I was thinking about the rejection of shocklog when I read this in the
current Economist. It uses a term new to me 'plutonomy' and I looked
it up on Google: lots of stuff since the two economists coined it in
2005, but not in wikipedia.

It is an interesting concept, especially to see it in the Economist.

Steve

--

  Buttonwood
Mutiny in the ranks

Feb 8th 2007
 From The Economist print edition
Reasons not to savour that fat bonus cheque

?IT'S the rich wot gets the pleasure, it's the poor wot gets the
blame.? The soldiers who sang that ditty in the first world war may
have been reflecting on the contrast between their lice-ridden,
shell-shocked existence and the creature comforts available to
aristocrats back home.

There was an enormous disparity between the income and wealth of
the top and bottom classes of society in the early days of the 20th
century, as there is today, another era of boisterous global trade.
The issue of inequality prompted Ben Bernanke, the Federal Reserve
chairman, to make a speech on February 6th calling for improvements in
education and training to help displaced workers.

Ajay Kapur and Niall Macleod, two Citigroup strategists, have invented
the term ?plutonomy? to describe an economy where the spending power
of the elite holds sway. They argue that American savings data are
distorted by the top 20% of the population. Whereas many Americans are
reasonably thrifty, the wealthiest group spends more than it earns.

The rich need not save because financial markets are doing their
savings for them. Rising equity and house prices drove up the
net-worth-to-income ratio of the wealthiest tenth of Americans from
5.8 in 1989 to 8.4 in 2004. That gives them a licence to spend and
makes them immune to petty worries like higher petrol prices.
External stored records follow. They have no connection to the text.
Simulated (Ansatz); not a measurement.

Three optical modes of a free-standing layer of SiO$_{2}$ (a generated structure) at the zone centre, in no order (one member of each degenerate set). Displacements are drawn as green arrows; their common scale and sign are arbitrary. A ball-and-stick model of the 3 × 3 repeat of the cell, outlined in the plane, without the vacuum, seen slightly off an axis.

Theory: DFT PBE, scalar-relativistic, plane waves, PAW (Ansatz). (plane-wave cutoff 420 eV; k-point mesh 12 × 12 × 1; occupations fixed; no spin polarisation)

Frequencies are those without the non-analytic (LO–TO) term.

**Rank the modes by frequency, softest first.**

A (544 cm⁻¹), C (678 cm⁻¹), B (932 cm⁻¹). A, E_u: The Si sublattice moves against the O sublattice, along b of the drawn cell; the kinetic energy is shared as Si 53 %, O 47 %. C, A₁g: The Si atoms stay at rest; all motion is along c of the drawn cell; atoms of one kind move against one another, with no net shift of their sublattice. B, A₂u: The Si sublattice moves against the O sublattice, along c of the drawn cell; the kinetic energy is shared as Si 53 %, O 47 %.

Furthermore, Messrs Kapur and Macleod say the rise of wealthy elites
in Russia and Asia may help explain why America finds it so easy to
fund its current-account deficit. Emerging-market plutocrats are
nervous about keeping their fortunes at home, lest the political winds
change. So they seek to move as much of it as possible to richer
countries. This, together with reserve management by the central banks
in Asia and oil-exporting countries, provides a steady source of
demand for American assets.

But what has caused this great dispersion of wealth? It is not
happening in all countries. The gap has been widening in America,
Britain and Canada but has barely budged in France, Japan or the
Netherlands. The two strategists cite numerous factors, including
rising executive pay and technological innovation, which have rewarded
high-skilled individuals. Globalisation, which seems to have lowered
the relative cost of unskilled labour and boosted the return to
capital, has also played its part.

Actually, if one looks at a broad sweep of history, it is the
relatively egalitarian 20th century that seems the exception. Mass
democracy is only 100 years old and it ushered in both the welfare
state and redistributive taxation. The rise of democracy, in turn, was
driven by the economic power of workers, especially those gathered in
large groups to work in mining, manufacturing and transport. As those
industries have ebbed, so have the forces of economic equality.

But although the workers have lost some of their economic power, they
have not lost their votes and may yet use them to redress the balance.
Messrs Kapur and Macleod suggest there may even be a link between the
growth of profits as a proportion of national income and the rising
popularity of far-right European parties such as the National Front in
France.

If there were such a backlash, it could be a threat not just to
globalisation, but to democracy itself. Opinion polls and low voter
turnout at elections may indicate widespread public disillusionment
with politicians. There is also scepticism about the fairness of
the political process, given the role companies play in financing
political parties. And this is during strong economic growth: imagine
what a recession could do.

The prospects for a tax grab on company earnings are limited,
given the ability of corporations to move quickly across national
boundaries. But even in countries (like America) without extremist
parties on the left or the right, politicians will be tempted to
deflect the voters' wrath away from their corporate paymasters
and towards an easier target??foreigners? of all types. Hence the
potential appeal of protectionist and anti-immigrant policies.

In time, this could undermine globalisation and reverse the relative
advantages of the rich (and the higher trend in profits). Although
many might welcome a more egalitarian world, the risk is that
protectionism would usher in a deep global recession, as it did in the
1930s.

It is easy to assume, with globalisation, that a rising tide lifts all
boats. And most people do gain, even if the improvement in their way
of life can sometimes be hard to discern. But workers whose factories
are shut are unlikely to see it that way. For them, it must seem these
days that a rising tide lifts only all yachts.